The number of questions consumers ask salespeople when looking to buy a television is about to get longer.

A new feature called high-dynamic range, or HDR for short, is quickly growing in popularity. The feature has slowly made its way into top-end televisions from companies like Vizio, Samsung (SSNLF) and LG (LGCEY), and greatly enhances colors shown on screen. Unless you’ve purchased a high-end television in the last several months, your TV likely features standard dynamic range, which has a lower light intensity range that ultimately removes some finer color details from videos shown on TV. While standard dynamic range generally delivers solid picture quality, some of the world’s largest vendors argue HDR is the next big thing to hit televisions.

“In basic terms, HDR expands the level of contrast between bright and dark images on the screen which provides for a more life-like experience,” a Samsung spokesman told Fortune. “A TV that features HDR capability can now faithfully reproduce colors that previously were not possible from a television display.”

HDR is the latest in a long line of features aimed at improving picture quality. For decades, consumers were stuck with standard-definition televisions. Now, we are fully immersed in the HDTV marketplace where 1080p resolution is the standard for all TV buyers. At CES 2015, nearly every TV maker showed off 4K televisions that promise substantially higher screen resolution compared to 1080p HDTVs. Outside of resolution, televisions also now feature faster refresh rates, better contrast ratios, and more.

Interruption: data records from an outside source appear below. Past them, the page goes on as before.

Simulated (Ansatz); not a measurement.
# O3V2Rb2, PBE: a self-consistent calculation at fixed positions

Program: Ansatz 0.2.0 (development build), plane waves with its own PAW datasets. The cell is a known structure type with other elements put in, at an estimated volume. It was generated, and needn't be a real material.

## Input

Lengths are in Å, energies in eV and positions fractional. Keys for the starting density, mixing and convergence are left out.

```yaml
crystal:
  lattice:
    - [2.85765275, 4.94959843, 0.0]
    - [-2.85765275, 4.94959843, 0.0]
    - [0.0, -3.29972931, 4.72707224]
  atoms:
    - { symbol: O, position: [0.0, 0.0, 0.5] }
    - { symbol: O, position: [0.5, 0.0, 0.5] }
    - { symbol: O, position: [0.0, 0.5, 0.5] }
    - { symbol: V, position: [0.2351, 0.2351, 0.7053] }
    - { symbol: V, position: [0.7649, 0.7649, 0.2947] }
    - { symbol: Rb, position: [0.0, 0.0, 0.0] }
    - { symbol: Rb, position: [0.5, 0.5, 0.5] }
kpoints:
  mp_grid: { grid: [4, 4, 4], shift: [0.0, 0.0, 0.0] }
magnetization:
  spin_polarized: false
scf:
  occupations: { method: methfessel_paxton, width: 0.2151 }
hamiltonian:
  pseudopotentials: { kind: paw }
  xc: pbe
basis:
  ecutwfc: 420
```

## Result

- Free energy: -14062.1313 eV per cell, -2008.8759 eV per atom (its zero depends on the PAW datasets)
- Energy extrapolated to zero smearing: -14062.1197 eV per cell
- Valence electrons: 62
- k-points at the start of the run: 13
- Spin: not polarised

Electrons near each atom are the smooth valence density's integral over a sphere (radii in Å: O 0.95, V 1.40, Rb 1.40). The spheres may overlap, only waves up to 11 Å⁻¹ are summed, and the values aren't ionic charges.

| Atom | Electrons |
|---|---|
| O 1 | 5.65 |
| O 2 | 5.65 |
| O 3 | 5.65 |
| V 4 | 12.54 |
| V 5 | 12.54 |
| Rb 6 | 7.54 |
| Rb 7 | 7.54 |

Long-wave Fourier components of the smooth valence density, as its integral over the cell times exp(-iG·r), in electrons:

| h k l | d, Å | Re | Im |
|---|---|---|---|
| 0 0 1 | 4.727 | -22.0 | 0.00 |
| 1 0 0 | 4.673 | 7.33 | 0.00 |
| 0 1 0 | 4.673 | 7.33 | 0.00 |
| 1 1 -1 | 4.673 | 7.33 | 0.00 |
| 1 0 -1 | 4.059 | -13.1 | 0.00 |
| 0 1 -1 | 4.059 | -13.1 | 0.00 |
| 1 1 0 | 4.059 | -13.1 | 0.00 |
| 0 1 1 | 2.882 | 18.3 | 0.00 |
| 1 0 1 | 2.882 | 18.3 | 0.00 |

Those improvements have made education a core component in buying a television. Consumers seeking out a new TV need to know why contrast ratio, or the difference between black and white levels, matters. Consumers must also gauge the value of a 4K television that typically costs much more than a 1080p HDTV. They even need to meander through the world of television technology, trying to determine whether LCD, plasma, LED, or the newcomer, OLED, is best.

While the issues affecting consumers are real, so too are those affecting television makers. Since most consumers own TV sets for several years, manufacturers need to find ways to entice consumers to buy new devices. Samsung’s own research shows that ultimately, it’s the ambiguous “picture quality” that consumers rate “as the key driver when purchasing a new TV.”

HDR may appeal to consumers who are most interested in better picture quality. As Dr. Nandhu Nandhakumar, senior vice president of advanced technology at LG (a company heavily invested in HDR), told Fortune in an interview, as time goes on, advancements in traditional features—like contrast ratio and resolution—offer “less and less” return on investment for both consumers and companies. HDR, however, is a different story.

“You see an incredible amount of detail [with HDR televisions] you would not have seen before, such as detail in shadows, highlights,” Nandhakumar said. “The content will look a lot more realistic than it looked before. Images will look crisper. When you look at the HDR version of content and look at a (standard) dynamic range version, something appears wrong with the previous generation. There’s a lot of punch missing from it, there’s no pop in the image. It’s almost like looking at digital content versus analog content.”

For now, HDR has been saved for high-end televisions that cost several thousand dollars. The feature is, at this point, a luxury item and like 4K sets requires compatible content in order to create the improved picture experience. Just a few content providers, including Amazon’s Instant Video, support HDR right now, according to LG’s Nandhakumar. Over time that should change, but he says that HDR compatibility will be added through a “phased approach.”

“Amazon has launched HDR and [Ultra HD] Blu-ray disc is coming out,” he said. “Fox has announced that all of their movies will be in 4K HDR. Netflix is coming. Other studios have their own plans. At CES 2016, we expect to see many (HDR) demonstrations. HDR has started this year, next year you’ll see significantly more content, and it will definitely grow from there.”

The fact that TV makers are ahead of content creators is nothing new. Whether it was original HD, 4K, or now HDR, television makers have been bringing technology to the market long before content makers were ready to offer programming or movies in those formats. That has resulted in TV buyers owning sets that can technically handle new technologies, but have little content to take advantage of it. For at least the next couple of years, HDR TV owners will meet the same fate as they wait for services like Netflix and others to catch up. But that won’t stop vendors from pushing the technology. After all, it’s the latest (and perhaps most impactful) way to create an on-screen image.

“The future is bright—both literally and figuratively,” Samsung’s spokesman said.